Publishing transitions

Generating transitions Most ICS devices have separate tasks for I/O, logic and protocols. RTIMDB exploits this pattern to allow the I/O task (called the "scanning task" in most RTIMDB-related documentation) to generate transitions in the database without blocking.

When the device initializes, it registers the scanning task as a producer with the database, and creates a number of points for which it will produce transitions. Once that is done and the system is ready, the scanning task will start producing transitions.

In order to do that without blocking, the scanning task calls beginTransaction to start a transaction and obtain a transaction object -- which is a writable slice in the lock-free transition queue associated with a time stamp to be applied to the values. It then adds the current value for each of the points. It can do this regardless of whether it knows the previous values of the points -- filtering will be done asynchronously.

Adding a transition to the transaction is a simple question of copying the value and incrementing a counter -- there is no locking involved. Once all the transitions have been put in the transaction, the scanning task calls commit (which, behind the scenes boils down to an atomic write of an integer value) to finish up the transaction.
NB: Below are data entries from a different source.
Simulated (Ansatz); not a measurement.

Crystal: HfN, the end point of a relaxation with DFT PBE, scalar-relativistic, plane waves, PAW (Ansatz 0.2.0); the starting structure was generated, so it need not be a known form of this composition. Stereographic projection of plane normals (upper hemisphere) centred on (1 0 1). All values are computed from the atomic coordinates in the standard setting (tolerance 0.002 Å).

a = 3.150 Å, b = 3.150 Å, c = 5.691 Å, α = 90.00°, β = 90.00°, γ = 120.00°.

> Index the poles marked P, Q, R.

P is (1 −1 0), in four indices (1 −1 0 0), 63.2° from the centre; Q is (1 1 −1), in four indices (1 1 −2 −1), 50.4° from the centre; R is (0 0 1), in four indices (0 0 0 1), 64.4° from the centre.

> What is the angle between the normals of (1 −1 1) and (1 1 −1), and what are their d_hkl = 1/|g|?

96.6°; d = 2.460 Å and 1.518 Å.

The following is code for a typical device with 16 binary inputs, 8 analog inputs and 8 binary outputs. Details::Timestamp timestamp(getCurrentTime()); auto transaction(database.beginTransaction(producer, timestamp));

for (unsigned int bi_index(0); bi_index < 16; ++bi_index)
{
    bool const binary_input_value(readBinaryInput(bi_index));
    transaction.add(Transition(bi_index, PointType::binary_input__, binary_input_value));
}
for (unsigned int bo_index(0); bo_index < 8; ++bo_index)
{
    bool const binary_output_value(readBinaryOutput(bo_index)); // read-back may have a few ms delay wrt commands
    transaction.add(Transition(bo_index, PointType::binary_output__, binary_ouput_value));
}
for (unsigned int ai_index(0); ai_index < 8; ++ai_index)
{
    float analog_input_value(readAnalogInput(ai_index)); // A2D converter takes a bunch of cycles to update this value, but we'll let RTIMDB sort out when it changes :0
    transaction.add(Transition(ai_index, PointType::analog_input__, analog_input_value));
}
database.commit(producer, transaction);

At the end of this code, the transaction is queued and is no longer the concern of the scan task.